Calgary

Black Pussy gig at Calgary's Palomino cancelled after outrage over name

A popular Calgary music venue is apologizing after booking a band with a controversial name.

Portland rockers have had shows cancelled previously due to pressure

The U.S. band Black Pussy will not be playing at the Palomino in Calgary in September after the venue received backlash over the booking. (@blackpussyband/Twitter)

A popular Calgary music venue is apologizing after booking a band with a controversial name.

The Palomino Smokehouse and Social Club announced on Thursday it has cancelled the Sept. 17 appearance of Black Pussy.

"We are sorry if any of our supporters, friends, regulars, partners or peers are disappointed or offended as that was certainly not our intent," the downtown bar posted on its Facebook page.

The Portland band has garnered attention in the past for its name choice. 

The feminist arts festival Femme Wave said on Wednesday it would be pulling out of the Palomino in November because of it.


The Palomino said that it is a strong supporter of independent music artists and "age, gender, race, sexuality or taste has never been judged here."

But the decision to drop the band from the lineup came after feedback from their community.


Reaction to the decision was mixed in the comment section under the post, and the band also weighed in.

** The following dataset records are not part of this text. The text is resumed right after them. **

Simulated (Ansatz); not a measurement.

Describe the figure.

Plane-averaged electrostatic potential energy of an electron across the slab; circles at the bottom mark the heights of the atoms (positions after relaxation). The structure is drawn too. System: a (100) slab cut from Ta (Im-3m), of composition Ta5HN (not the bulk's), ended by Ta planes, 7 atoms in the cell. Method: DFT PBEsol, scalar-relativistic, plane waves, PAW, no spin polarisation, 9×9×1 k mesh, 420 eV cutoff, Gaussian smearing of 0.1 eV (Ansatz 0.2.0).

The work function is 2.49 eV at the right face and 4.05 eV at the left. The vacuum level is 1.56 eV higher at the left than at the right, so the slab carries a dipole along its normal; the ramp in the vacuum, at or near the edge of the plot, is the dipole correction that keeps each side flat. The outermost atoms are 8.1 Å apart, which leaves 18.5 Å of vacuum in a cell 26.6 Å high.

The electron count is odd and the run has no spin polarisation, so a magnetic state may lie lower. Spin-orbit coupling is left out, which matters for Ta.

But it's nothing new for the group, which faced a petition last year asking Canadian venues to boycott the band.

The band's name is an apparent reference to the 1971 Rolling Stones song Brown Sugar that, according to the petition, "unmistakably refers to raping black women during slavery."

According to their online bio, founder Dustin Hill thought the name was "fantastic" and it "encapsulates exactly what the band is: a sex-charged, '70s-influenced, hide-your-daughters-because-they're-coming-to-town rock 'n' roll band."

He said he has no plans to change the name, and most people aren't offended by it.

"I think real feminists are offended by how these people are reacting," Hill said in a 2015 interview. "I'm seeing a bigger group of that than the people offended by our band name."

Hill said the name came to him in a "meditative state".

"I wanted something that felt sexy and '70s. Those two words came to me, and I'm like, 'OK' and I felt the vibe of it for sure," he said.

"From there, I researched the words and what they meant which then led me to the Rolling Stones Brown Sugar song … it was claimed to be an anti-racist, anti-rape song, I just felt like I had hit the jackpot with a band name."